We can use this function to plot how the much weight the games in the past is given for different values of \(\xi\). Here we see that \(\xi = 0\) gives the same weight to all the matches. I have also set the currentDate as a day in April 2013 to illustrate how future dates are weighted 0.

WeightXi

To figure out the optimal value for \(\xi\) Dixon and Coles emulated a situation where they predicted the match results using only the match data prior to the match in question, and then optimizing for prediction ability. They don’t explain how exactly they did the optimizing, but I am not going to use the optim function to do this. Instead I am going to just try a lot of different values of \(\xi\), and go for the one that is best. The reason for this is that doing the prediction emulation takes some time, and using an optimizing algorithm will take an unpredictable amount of time.

I am not going to use the Dixon-Coles model here. Instead I am going for the independent Poisson model. Again, the reason is that I don’t want to use too much time on this.

To measure prediction ability, Dixon & Coles used the predictive log-likelihood (PLL). This is just the logarithm of the probabilities calculated by the model for the outcome that actually occurred, added together for all matches. This means that a greater PLL indicates that the actual outcomes was more probable according to the model, which is what we want.

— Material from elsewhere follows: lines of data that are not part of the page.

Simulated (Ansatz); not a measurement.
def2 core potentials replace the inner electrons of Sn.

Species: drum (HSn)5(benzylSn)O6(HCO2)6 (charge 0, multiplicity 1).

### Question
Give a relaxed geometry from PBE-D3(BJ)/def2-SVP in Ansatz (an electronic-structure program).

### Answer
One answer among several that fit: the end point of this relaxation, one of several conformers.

I want to use an additional measure of prediction ability to complement the PLL: The ranked probability score (RPS). This is a measure of prediction error, and takes on values between 0 and 1, with 0 meaning perfect prediction. RPS measure takes into account the entire probability distribution for the three outcomes, not just the probability of the observed outcome. That means a high probability of a draw is considered less of an error that a high probability of away win, if the actual outcome was home win. This measure was popularized in football analytics by Anthony Constantinou in his paper Solving the Problem of Inadequate Scoring Rules for Assessing Probabilistic Football Forecast Models. You can find a link to a draft version of that paper on Constantinou’s website.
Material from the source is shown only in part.